ModelHandler provides ML APIs

ModelHandler exposes machine learning models as APIs that applications can use over a REST API. (From v1.46.)

Classifier
Expose Endpoints
- Example Usage
- API Reference
GroupMeans
Links to Machine Learning and Analytics Usecases

Classifier

Classifiers categories input data into different classes. This is used for success/failure prediction in many scenarios. Here’s an example that classifies iris.csv:

import pandas as pd
from gramex.ml import Classifier

# Read the data into a Pandas DataFrame
data = pd.read_csv('iris.csv', encoding='utf-8')

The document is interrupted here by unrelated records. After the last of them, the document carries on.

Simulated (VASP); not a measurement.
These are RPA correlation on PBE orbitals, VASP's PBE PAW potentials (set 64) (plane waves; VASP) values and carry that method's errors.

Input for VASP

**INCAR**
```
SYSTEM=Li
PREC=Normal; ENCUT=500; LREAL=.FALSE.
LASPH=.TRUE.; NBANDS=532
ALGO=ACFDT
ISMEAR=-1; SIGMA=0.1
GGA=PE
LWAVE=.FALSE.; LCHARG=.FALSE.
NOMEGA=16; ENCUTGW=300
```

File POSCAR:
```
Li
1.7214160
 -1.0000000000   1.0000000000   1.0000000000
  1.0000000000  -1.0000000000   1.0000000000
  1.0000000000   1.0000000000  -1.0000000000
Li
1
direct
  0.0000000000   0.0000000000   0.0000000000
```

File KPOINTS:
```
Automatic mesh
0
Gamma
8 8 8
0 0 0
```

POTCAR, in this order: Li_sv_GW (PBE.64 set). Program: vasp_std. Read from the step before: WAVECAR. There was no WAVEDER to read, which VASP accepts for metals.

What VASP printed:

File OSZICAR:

# Construct the model. The model only accepts a path where it should be saved
model = Classifier(
    model_class='sklearn.svm.SVC',        # Any sklearn model works
    model_kwargs={'kernel': 'sigmoid'},   # Optional model parameters
    url=filepath,
    # Input column names in data
    input=['sepal_length', 'sepal_width', 'petal_length', 'petal_width'],
    output='species'
)
# Train the model
model.train(data)                         # DataFrame with input & output columns
model.save('iris.pkl')

This saves the model as model.pkl. You can use this in Python to make predictions:

import gramex.ml

model = gramex.ml.load('iris.pkl')
result = model.predict([{
  'sepal_length': 5.7,
  'sepal_width': 4.4,
  'petal_length': 1.5,
  'petal_width': 0.4,
}])
# result should be ['setosa']

Expose Endpoints

Such ML models can be exposed as a REST API.

url:
  modelhandler:
    pattern: /$YAMLURL/model/(.*?)/(.*?)
    handler: ModelHandler
    kwargs:
      path: $YAMLPATH # Folder with model files

This folder may contain multiple models. In our example, it would have iris.pkl. The endpoint for this model is model/iris/, which shows basic model information.

Source

See the Iris model info

To classify using the model, visit model/iris/?sepal_width=1&sepal_length=2&petal_width=3&petal_length=4. This returns a JSON list with the inputs and the result:

[
  {
    "sepal_length": "2",
    "sepal_width": "1",
    "petal_length": "4",
    "petal_width": "3",
    "result": "versicolor"
  }
]

You can classify as many inputs as required by repeating the parameters. For example:

model/iris/?sepal_width=1.2&sepal_length=2.4&petal_width=3.2&petal_length=4.2
           &sepal_width=4.4&sepal_length=5.7&petal_width=0.4&petal_length=1.5
           &sepal_width=7.2&sepal_length=3.6&petal_width=6.1&petal_length=2.5

returns:

[
  {
    "sepal_length": "2.4",
    "sepal_width": "1.2",
    "petal_length": "4.2",
    "petal_width": "3.2",
    "result": "versicolor"
  },
  {
    "sepal_length": "5.7",
    "sepal_width": "4.4",
    "petal_length": "1.5",
    "petal_width": "0.4",
    "result": "setosa"
  },
  {
    "sepal_length": "3.6",
    "sepal_width": "7.2",
    "petal_length": "2.5",
    "petal_width": "6.1",
    "result": "virginica"
  }
]

Source

Try classifying multiple values

Notes:

To create a model send a PUT/POST request to /model/<name>/ with the following URL Query Parameters or JSON Body Arguments
- model_class: the scikit-learn class of the model you want to train
- url: any valid formhandler URL, Currently, you can’t send a file to the endpoint. If using a database, add a query/queryfunction/table as you would for formhandler.
- input: the columns in the dataset to use as inputs for the model.
- output: the output column.
- model_kwargs (optional): a dictionary with any model parameters
- labels (optional): list of possible output values
creating a model, will not train by default - just create the model object and save it to disk.
Send a PUT/POST Request with Model-Retrain: true in the request headers to train the model on the training data.
To get predictions, send a GET/POST Request to /model/name/ with the input columns as URL Query Parameters/JSON Body Arguments.
Multiple predictions are available by sending lists through URL Query Parameters/JSON Body Arguments. JSON Body Arguments can be formatted as follows

{
    "col1":["val1","val2"],
    "col2":["val3","val4"],
    "model_class":"sklearn.ensemble.RandomForestClassifier"
}

URL Query Parameters can be sent as they usually are in formhandler - /model/<name>/?col1=val1&col2=val2&col1=val3..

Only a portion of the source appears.